Question

Find the value of $\sin \,{{1845}^{{}^\circ }}$

Answer 1

Hint: Convert the given angle in the expression of the problem to acute angle form i.e. between ${{0}^{{}^\circ \,}}-\,{{90}^{{}^\circ }}\left( \,\dfrac{\pi }{2}\, \right)$. And use the quadrant rules that sin function is positive in the first and second quadrant and negative in the third and fourth quadrant. If the angle in function has involvement of multiple of $\dfrac{\pi }{2}\left( \text{not}\,\pi \right)$ i.e., of type $\dfrac{n\pi }{2}\pm \theta $, then change sine function to cosine or if summation of angle is of type $n\pi \pm \theta $, then do not change the trigonometric function. Use the above rules to get the answer. Use: $\sin \dfrac{\pi }{4}=\dfrac{1}{\sqrt{2}}$.

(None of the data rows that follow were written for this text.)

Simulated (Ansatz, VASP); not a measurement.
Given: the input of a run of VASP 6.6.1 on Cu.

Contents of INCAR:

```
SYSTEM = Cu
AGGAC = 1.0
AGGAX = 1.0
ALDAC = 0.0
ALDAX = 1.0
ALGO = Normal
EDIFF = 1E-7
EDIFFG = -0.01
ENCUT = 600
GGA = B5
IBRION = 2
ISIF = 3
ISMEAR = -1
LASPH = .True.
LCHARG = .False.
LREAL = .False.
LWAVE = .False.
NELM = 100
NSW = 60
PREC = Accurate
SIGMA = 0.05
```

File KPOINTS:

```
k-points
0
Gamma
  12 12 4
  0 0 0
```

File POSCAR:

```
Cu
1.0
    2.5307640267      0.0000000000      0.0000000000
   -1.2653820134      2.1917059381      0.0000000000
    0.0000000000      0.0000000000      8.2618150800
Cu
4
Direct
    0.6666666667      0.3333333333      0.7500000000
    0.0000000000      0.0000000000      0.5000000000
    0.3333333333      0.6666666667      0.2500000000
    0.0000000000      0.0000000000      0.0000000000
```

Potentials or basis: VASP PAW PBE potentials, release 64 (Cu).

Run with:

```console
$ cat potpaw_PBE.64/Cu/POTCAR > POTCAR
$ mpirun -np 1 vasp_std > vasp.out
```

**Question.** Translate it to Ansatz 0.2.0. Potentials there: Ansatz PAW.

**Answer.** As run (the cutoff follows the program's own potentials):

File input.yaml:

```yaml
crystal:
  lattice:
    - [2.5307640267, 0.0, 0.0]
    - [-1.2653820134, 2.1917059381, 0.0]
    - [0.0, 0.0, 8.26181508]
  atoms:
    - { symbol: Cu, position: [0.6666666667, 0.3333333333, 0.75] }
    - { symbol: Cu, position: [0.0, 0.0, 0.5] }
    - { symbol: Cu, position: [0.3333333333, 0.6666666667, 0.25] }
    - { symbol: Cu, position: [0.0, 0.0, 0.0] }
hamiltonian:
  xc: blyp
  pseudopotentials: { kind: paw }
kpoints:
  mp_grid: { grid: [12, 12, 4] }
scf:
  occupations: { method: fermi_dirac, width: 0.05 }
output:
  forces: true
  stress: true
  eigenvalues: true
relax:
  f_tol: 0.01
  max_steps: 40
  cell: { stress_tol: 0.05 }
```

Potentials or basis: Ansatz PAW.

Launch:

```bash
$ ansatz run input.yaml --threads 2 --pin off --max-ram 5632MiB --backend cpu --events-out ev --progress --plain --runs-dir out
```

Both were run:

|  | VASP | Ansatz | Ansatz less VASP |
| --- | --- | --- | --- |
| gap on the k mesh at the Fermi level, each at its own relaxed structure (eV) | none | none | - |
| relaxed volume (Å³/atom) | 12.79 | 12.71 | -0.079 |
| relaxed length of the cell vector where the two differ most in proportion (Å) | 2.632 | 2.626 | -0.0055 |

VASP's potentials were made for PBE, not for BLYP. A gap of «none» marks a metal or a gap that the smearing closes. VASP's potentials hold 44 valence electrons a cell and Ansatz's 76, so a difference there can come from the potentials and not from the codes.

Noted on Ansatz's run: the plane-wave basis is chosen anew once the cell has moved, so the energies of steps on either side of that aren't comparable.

Complete step-by-step answer:

Given expression in the problem is $\sin \,{{1845}^{{}^\circ }}$.

Let us suppose the value of the given expression is P so, we can write the equation as,
$P=\sin \,{{1845}^{{}^\circ }}..............(i)$

Now, we can observe that the angle involved in the above expression is not lying in ${{0}^{{}^\circ }}-\,{{90}^{{}^\circ }}$ i.e., not acute angle and we have known values of trigonometric function only in ${{0}^{{}^\circ }}\,-{{90}^{{}^\circ }}$. It means we have to convert the given angle to an acute angle form with the help of some trigonometric identities.
Hence, let us divide the given expression by ${{180}^{{}^\circ }}$, so, that we can write the given angle in form of a sum of angle which is multiple of ${{180}^{{}^\circ }}$ in the following way:

\[{{1845}^{{}^\circ }}={{180}^{{}^\circ }}\times 10+{{45}^{{}^\circ }}..............(ii)\]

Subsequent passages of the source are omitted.